British Columbia rocks my world. With the release of the annual budget today, provincial officials just announced that they will levy a carbon tax to help drive down emissions. Even better, the carbon tax will be a tax shift—surely the best instance of tax shifting in the Northwest:

Finance Minister Carole Taylor vowed Tuesday that all money collected through the new tax will be returned through a package of tax cuts and credits.

Done correctly, the tax shift will send a clear price signal that discourages emissions, even while it promotes progressive tax policy. And what do you know?

Corporate and personal income tax rates will drop to help make the tax revenue neutral, and lower-income British Columbians will receive an annual climate action credit of $100 per adult and $30 per child.

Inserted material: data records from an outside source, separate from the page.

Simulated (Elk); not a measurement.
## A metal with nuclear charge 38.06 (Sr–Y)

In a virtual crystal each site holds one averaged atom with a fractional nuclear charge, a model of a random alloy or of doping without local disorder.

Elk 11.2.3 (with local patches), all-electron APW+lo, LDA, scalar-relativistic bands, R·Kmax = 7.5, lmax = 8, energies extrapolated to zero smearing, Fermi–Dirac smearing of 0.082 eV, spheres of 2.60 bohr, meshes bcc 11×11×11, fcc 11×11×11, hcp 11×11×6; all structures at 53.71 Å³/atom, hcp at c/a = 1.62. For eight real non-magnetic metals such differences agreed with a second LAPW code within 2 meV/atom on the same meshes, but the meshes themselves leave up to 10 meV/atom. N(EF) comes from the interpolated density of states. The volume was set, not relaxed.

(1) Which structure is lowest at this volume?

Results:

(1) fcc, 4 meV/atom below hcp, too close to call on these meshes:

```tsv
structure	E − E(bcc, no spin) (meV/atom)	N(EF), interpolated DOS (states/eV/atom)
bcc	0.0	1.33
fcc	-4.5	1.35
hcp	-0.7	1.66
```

In fairness, without futher details, we can’t know for sure whether the tax shift will adequately address questions of climate fairness. Still, it’s an awfully promising start.

Details of the plan:

Taylor said the new carbon tax will begin July 1, starting at a rate that will have drivers paying about an extra 2.4 cents per litre of gasoline at the pumps. The tax—which will apply to virtually all fossil fuels, including gasoline, diesel, natural gas, coal, propane and home heating fuel—will then increase each year after that until 2012, reaching a final price of about 7.2 cents per litre at the pumps. After that, Taylor said, it will rest with the government of the day to decide if the tax rate should change any further.

For non-metric Americans, this means…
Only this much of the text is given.